Lets start with a confession: The pendant I’m talking about in this post is crude and unfinished. I mean, it’s done, it’s just rough. I’m telling myself it’s more like a rustic stew full of large chunks of vegetables served with a hunk of bread torn from the fresh loaf than a light, dainty creamed soup served in an interestingly shaped modern bowl with a fancy swirl of crème fraiche. That is partly true, but the other half of the truth is that this is my first experiment in the realm of recycling computer parts into jewelry. There are a few techniques that are new to me, a few that I’m making up as I go, and all in all I think it came out fairly pretty with that considered. Nothing exploded in the process of making it either, which is a small miracle and cause for celebration in its own right.
Most of the above pendant started out as pieces of a broken computer. The idea for this came in to my head when my laptop’s keyboard kicked the bucket. I paid an utterly unreasonable amount to have some people-who-shall-remain-nameless-but-often-drive-around-in-VW-bugs-with-their-logo-on-the-side fix it, and when they finally did so (after many, many weeks, I might add), they returned the defunct keyboard to me like I was going to be able to do something with it. It turned out they weren’t so far off, because just having the thing meant I had to rip it apart down to its smallest components. Those components are actually rather pretty.

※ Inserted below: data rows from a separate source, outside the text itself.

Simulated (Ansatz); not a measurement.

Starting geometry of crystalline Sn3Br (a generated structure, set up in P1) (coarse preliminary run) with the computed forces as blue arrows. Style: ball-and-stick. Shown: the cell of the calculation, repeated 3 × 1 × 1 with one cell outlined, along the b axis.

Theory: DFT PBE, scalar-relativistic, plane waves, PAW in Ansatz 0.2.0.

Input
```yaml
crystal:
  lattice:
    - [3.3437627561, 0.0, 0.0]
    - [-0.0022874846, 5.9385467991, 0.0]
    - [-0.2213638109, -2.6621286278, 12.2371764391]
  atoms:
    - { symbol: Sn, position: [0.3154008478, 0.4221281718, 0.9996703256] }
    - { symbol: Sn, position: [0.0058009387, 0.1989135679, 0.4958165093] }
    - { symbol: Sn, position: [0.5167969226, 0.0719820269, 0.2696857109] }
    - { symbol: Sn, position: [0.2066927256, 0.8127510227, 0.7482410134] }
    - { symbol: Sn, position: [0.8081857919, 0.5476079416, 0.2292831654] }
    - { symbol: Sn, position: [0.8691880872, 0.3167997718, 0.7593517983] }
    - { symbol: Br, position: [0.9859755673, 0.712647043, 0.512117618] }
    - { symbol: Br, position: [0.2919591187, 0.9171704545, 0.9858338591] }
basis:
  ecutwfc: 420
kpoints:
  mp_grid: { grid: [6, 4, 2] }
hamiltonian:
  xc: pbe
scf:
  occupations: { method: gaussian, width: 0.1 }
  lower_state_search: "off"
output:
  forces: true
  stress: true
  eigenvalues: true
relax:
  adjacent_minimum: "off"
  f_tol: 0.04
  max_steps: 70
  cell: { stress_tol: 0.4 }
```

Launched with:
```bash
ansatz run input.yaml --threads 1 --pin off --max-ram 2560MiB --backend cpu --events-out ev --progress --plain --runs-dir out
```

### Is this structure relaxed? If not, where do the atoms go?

Then for a long time I did nothing with it. The idea was there, almost exactly like this pendant in my head, but the motivation was not. That is, until two more dead keyboards found their way to me via a garage raid. Now I had so much material I couldn’t just tuck it under the coffee table and forget about it.
I love a lot of the concepts behind this project – for one, I’m recycling, which I’m always for. I’m also exposing the inner workings of a computer component that most people don’t ever really see, and finding that they are actually rather beautiful.
The backing of the pendant is the metal bottom plate of the keyboard (which is inside of the plastic case you see, if it’s an external keyboard). On top of that is the clear plastic sheet with lines and dots on it that makes up the next layer in a keyboard and which probably does something fancy like make pressing the keys work, but I’m not smart or educated enough to really know. All I know is that it’s pretty.
To give the whole thing some rigidity and durability, this assembly is covered in clear resin – and to hold in that resin, I bent copper wire around the edges and used it to make a shallow cup. Essentially what I’m saying is I made a
lazy brilliant bezel setting. Sort of. It leaked resin while it was curing (did I mention this was my first time using resin and I didn’t really know what I was doing anyway?), making an uneven layer across the back which was easy enough to sand off but left that part with a rough texture. Neat looking, but it made extra work and was not the best way to do things.
I do plan to make a lot more of these though. Not exactly like this – I’ll probably vary the shapes, make some pendants or earrings or beads, and refine the technique so they’re cleaner and neater in the future. Some will probably be made with other parts of dead computers (I’m looking at you, pretty blue plastic being used as the stand in the above photo). It’s an unrefined start, but an exciting one.